ASKE-E Month 7 Milestone Report¶
Natural language dialogue interaction with EMMAA models¶
This month we developed a new feature that allows users to directly “chat” with an EMMAA model. The main idea is to make use of the CLARE dialogue system we have previously developed, and create custom instances of it, on demand, that load a given EMMAA model and conduct dialogue with respect to that model. An instance of the CLARE system is running on a remote server and can handle multiple independent user sessions simultaneously. Chat sessions are orchestrated through the Pusher framework (https://pusher.com/) which handles the real-time aspects of the chat interaction (initialize new user session, asynchronously listen to messages, deliver messages to connected clients, etc.). In EMMAA, we implemented a Pusher chat client which integrates into the main EMMAA dashboard. When clicking on the “Chat” button on the card representing a model on the EMMAA dashboard, a new page opens up where the user can put in their email (this is automatically populated if the user is logged in) and start the chat session. They can then talk about a variety of topics, including mechanisms represented in the given EMMAA model.
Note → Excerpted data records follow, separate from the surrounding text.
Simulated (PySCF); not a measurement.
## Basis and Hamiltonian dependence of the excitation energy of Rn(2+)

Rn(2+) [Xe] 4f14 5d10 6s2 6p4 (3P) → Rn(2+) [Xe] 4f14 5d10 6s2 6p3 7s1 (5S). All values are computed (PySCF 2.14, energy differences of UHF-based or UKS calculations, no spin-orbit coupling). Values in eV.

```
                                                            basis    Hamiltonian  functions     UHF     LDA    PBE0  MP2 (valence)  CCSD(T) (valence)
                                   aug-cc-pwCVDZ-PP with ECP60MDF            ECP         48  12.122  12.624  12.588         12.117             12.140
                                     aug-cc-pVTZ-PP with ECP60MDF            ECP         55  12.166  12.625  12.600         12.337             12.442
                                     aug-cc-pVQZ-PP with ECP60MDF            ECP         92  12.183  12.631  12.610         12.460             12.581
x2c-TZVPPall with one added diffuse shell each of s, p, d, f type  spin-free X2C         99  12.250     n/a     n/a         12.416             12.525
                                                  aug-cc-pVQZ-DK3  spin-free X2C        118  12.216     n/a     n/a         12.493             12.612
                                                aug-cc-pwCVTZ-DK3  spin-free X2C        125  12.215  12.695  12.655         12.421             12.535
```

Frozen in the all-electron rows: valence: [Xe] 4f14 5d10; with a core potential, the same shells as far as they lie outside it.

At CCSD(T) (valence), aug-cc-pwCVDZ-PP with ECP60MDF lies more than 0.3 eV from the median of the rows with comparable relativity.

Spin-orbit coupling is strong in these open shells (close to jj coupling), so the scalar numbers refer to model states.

The image below shows the new “Chat” buttons on the EMMAA dashboard:
The screenshots below show dialogues with two different EMMAA models: the MARM model above and the RAS model below. The first question “what does BRAF interact with?” highlights the fact that in the two sessions, these questions are answered with respect to two different model contexts. In the MARM model, we find that “BRAF can interact with BRAF, RAF1, KRAS, MAPK1, and vemurafenib”, whereas in the RAS model, we find that “BRAF can interact with MAP2K1, SRC, KRAS, and BAD”.
Chat with the MARM model:
Chat with the RAS model:
A key feature of human-machine dialogue as implemented by CLARE is that it maintains dialogue context and can interpret and answer follow-up questions using co-references that refer to previous questions or answers. This allows exploring complex mechanisms, such as ones represented by EMMAA models, sequentially. This kind of sequential exploration with intuitive co-reference resolution would be difficult to implement using traditional form-based web interfaces.
The two dialogues above also demonstrate this context-aware co-reference resolution feature. For instance, the questions “are any of those small molecules?”, “are any of those kinases?” or “are there any drugs for any of those?” are all questions making use of this feature.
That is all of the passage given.